Here is a quick summary of our series so far:
In Part I, we explored an overview of the private equity market and learned there are many different types of PE firms. This presents opportunities for a plethora of Middle Market companies in various industries and of different sizes.
In Part II, we examined the key qualitative characteristics for companies sought out by private equity. In general, private equity firms have a limited time horizon in mind, seek out a high ROI on their investments, and place value on factors such as control and existing management. Companies with strong management, dedication to the business, a focused business plan, and a competitive market niche will be more attractive to prospective purchasers.
In Part III, we discussed how valuation can drive deals including the concept of multiple arbitrage. In short, private equity looks to purchase a company, fundamentally grow improve the business, then sell it for a higher multiple than at which it was purchased.
In Part IV, we will discuss what all this means if you are currently a Middle Market business owner (or are an advisor to one).
Size Matters (Redux)
I’ve shown this chart before but it’s an important point to repeat that size does matter when it comes to attracting potential business suitors, including private equity. In the chart below (courtesy of the AM&AA), you can see that valuation multiples on average grow not in a linear fashion, but rather in step-fashion. The reason for this is that different size levels will attract certain characteristics of buyers. At the very low end of the range, Main Street businesses are usually only going to attract owner-operators. Given the limited financial power of prospective buyers, multiples tend to range at the low end. This usually encompasses business with revenues of $5 million or less.

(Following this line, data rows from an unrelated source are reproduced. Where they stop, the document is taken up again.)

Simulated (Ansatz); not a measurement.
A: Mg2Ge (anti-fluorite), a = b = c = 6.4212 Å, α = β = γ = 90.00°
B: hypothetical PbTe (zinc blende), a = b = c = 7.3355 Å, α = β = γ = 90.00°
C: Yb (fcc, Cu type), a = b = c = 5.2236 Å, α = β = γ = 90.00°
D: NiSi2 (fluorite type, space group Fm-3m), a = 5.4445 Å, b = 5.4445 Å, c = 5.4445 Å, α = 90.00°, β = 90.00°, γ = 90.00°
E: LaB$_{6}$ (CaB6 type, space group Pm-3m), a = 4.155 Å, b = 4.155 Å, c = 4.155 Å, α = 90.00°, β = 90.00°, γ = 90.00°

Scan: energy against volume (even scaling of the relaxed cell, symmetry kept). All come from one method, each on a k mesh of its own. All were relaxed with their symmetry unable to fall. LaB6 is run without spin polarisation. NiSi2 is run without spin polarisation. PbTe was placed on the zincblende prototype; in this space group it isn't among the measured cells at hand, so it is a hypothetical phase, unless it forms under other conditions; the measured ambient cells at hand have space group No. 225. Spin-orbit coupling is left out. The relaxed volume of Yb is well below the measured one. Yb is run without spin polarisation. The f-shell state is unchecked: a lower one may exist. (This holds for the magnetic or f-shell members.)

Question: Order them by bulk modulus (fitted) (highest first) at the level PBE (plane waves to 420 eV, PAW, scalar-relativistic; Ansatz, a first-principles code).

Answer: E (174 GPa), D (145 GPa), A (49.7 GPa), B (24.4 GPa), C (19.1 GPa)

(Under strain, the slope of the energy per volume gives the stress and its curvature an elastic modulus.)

At the next level up are companies with revenues in the $5 million to $30 million, which are generally referred to as the Lower Middle Market. As revenues grow, the companies will have greater ability to attract more buyers. Such buyers will have more ability to use leverage to make acquisitions than smaller companies, which helps to expand multiples. In addition, in this space there will increasingly be a larger amount of strategic purchasers who may pay higher multiples due to synergistic benefits or strategic reasons. Lastly, the ability to attract private equity can bring prospective new acquirers to the table. In short, the ability to attract more investors (especially those with more buying power), will lead to higher potential multiples. Thus, a growth strategy must always be a part of any exit plan to maximize your potential multiple and maximize the number of potential suitors.
Since developing a growth strategy is important, it should be incorporated into a comprehensive exit plan. A growth strategy requires the following elements:
- An understanding of the current valuation of the business;
- The potential range of values at which the business might sell given market transactions;
- The key value drivers of the business (what gives the company its value?);
- A determination of what steps are required to grow the company and improve its value;
- Prioritize these steps; and
Execute the strategy over a series of 90-day (or equivalent) increments.
A prioritized growth plan will help you make your company more transferable and sell for a higher multiple.
An automobile can look sporty and attractive on the outside but no matter how attractive it is on the outside, it still needs an engine to run. Similarly, a business can have an owner, a management team, talented employees, etc., but if it doesn’t have an infrastructure to support the running of the business, the execution of the company is going to be flawed. To be truly valuable, a company needs to separate ownership from the business, which creates transferability. Next, systems and processes need to be put in place to create scaleability.
An attractive business will have some sort of intangibles that draws interest from other investors. Perhaps they have a unique way of running their business, or their products or services are highly differentiated from the market. Perhaps, the company has an innate ability to attract the best minds in industry to work for them. Best-in-class businesses have a certain “it” factor that may be hard to define, but it gives them a natural advantage over their competition and this makes them more valuable and sought after. Taking account of your intangibles and leveraging them to your advantage is your goal.
- To become attractive to outside investors such as private equity, companies need to grow.
- To grow, they need to develop a growth strategy. They then need to prioritize these action steps to successfully execute.
- Companies need to create an infrastructure to support that growth. That infrastructure creates transferability and scalability.
- Intangible qualities of a company will always differentiate it from its competitors and make it more attractive and valuable.
- All of the above will make a company more valuable and transferable.